Reducing the amount of data needed to reproduce video saves storage space, increases access speed and is the only way to achieve motion video on digital computers. This document looks at digital video and explains some techniques of reducing the storage space needed.
After looking at the Moving Pictures Experts Group (MPEG) standard, an objective look at some of its many competitors in the same market place is looked at. Some applications of digital video are presented.
Digital video is not without its problems, many of which are shared by all digital medium. These problems are discussed to some length.
A great deal of research has gone into image and video compression and indeed it is quite difficult to invent something new in this field. A diagram showing the many compression techniques are shown in figure 2.1. The assumption is that the input is always a PCM digitised signal in colour components. The output of the compression process is a bitstream. Lets consider each technique briefly :
Simple Compression Techniques Various techniques exist, including :
- Truncation Reduces data by reducing the number of bits per pixel. This suffers from contouring (resolution loss) but has the advantage that processing is simple.
- Colour Lookup Table (CLUT) Pixel values represent an index into a table of colours. The processing for this is non-trivial.
- Run length coding Blocks of repeated pixels are replaced with a pixel value and a count. This works well on images with blocks of single colours and can achieve a high compression ratio. However it not effective if images contain no repetitive areas.
This technique aims to send a subset of the pixels and use interpolation to reconstruct the intervening pixels. This technique is particularly useful for motion sequences, as certain frames are compressed by still compression ; the frames between these are compressed by doing an interpolation between the other frames and sending only the data needed to correct the interpolation.
This relies on the fact that there is nearly always some redundancy between frames in a sequence. There are two common methods :
Transform Coding Techniques
- DPCM (Differential Pulse Code Modulation) This operates at the pixel level and sends only the difference between successive pixels. Since there is likely to be very little difference between adjacent pixels we can encode the value into smaller data widths. This technique suffers from slope-overload which causes smearing at high contrast edges in an image.
- ADPCM (Adaptive DPCM) This tries to reduces the slope-overload by using smaller steps for the difference values.

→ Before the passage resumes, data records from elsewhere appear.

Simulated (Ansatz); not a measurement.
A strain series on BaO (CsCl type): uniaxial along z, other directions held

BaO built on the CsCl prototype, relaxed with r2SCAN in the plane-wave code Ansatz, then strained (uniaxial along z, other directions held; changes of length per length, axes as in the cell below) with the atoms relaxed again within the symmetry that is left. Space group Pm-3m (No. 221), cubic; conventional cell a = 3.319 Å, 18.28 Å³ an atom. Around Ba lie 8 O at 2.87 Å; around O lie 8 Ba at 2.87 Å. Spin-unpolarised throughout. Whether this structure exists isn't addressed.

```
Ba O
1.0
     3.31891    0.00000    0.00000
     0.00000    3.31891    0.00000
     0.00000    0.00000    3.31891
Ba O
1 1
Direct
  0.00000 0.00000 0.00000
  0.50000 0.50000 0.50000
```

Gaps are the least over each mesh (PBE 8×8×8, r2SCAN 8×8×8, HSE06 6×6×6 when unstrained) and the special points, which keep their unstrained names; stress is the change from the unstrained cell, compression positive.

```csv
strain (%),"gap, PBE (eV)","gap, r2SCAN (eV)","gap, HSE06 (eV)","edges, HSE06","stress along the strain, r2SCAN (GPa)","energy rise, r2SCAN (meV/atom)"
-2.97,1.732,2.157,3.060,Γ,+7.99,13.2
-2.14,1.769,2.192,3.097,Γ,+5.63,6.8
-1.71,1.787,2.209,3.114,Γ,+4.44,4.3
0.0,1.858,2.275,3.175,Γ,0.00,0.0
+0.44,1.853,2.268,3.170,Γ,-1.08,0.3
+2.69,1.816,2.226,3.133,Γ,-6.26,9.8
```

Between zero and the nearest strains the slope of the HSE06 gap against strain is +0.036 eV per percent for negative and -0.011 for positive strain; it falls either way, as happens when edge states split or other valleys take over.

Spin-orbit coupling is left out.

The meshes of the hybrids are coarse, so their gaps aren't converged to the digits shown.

A transform is a process that converts data into an alternate form which is more convenient for some particular purpose. Transforms are ordinarily designed to be reversible. Useful transforms typically operate on large blocks of data and perform some complex calculations. In general transform coding becomes more useful with larger blocks. The Discrete Cosine Transform (DCT) is especially important for video compression.
The DCT The DCT is performed on a block of horizontally and vertically adjacent pixels (typically an 8 by 8 block of pixels). The outputs represent amplitudes of two dimensional spatial frequency components. These are called DCT coefficients. The coefficient for zero spatial frequency is called the DC coefficient and it is the average value of all the pixels in the block. The rest of the coefficients represent progressively higher horizontal and vertical spatial frequencies in the block.Statistical Coding (or Entropy Coding) This takes advantage of the statistical distribution of the pixel values. Some data values can occur more frequently then others and therefore we can set up a coding technique that use less bits for these values. One widely used form of this coding is Huffman encoding. This technique has the overhead that a syntax has to be pre-defined or sent for the decoder to work.
Since adjacent pixel values tend to be similar or vary slowly from one to another, the DCT processing provides opportunity for compression by forcing most of the energy into lower spatial frequency components. In most cases, many of the higher frequency coefficients will have zero or new-zero values and therefore can be ignored.
The decoder performs the reverse process, but due to the transcendental nature of the DCT the reverse process can only be approximated and hence some loss takes place. The trick is to use some cunning methods of keeping coefficients so that the loss is minimally visible.
Compression is needed to simply reduce the amount of space that video would otherwise take to store. There are many factors to consider when choosing a compression technique :
- Real-Time / Non-Real-Time This refers to capturing, compressing, decompressing and playing back all in real time with no delays. The requirement is to have sufficient frame rate (frames per second)to make sure that there is no jerky motion.
- Symmetrical / Asymmetrical Symmetrical implies capturing, storing, and playback at the same rate. Asymmetrical uses more time to compress and hence may have an advantage for playback speed.
- Compression Ratio The compression ratio relates the numerical representation of the original video in comparison to the compressed video. Generally the higher the compression ratio the poorer the video quality.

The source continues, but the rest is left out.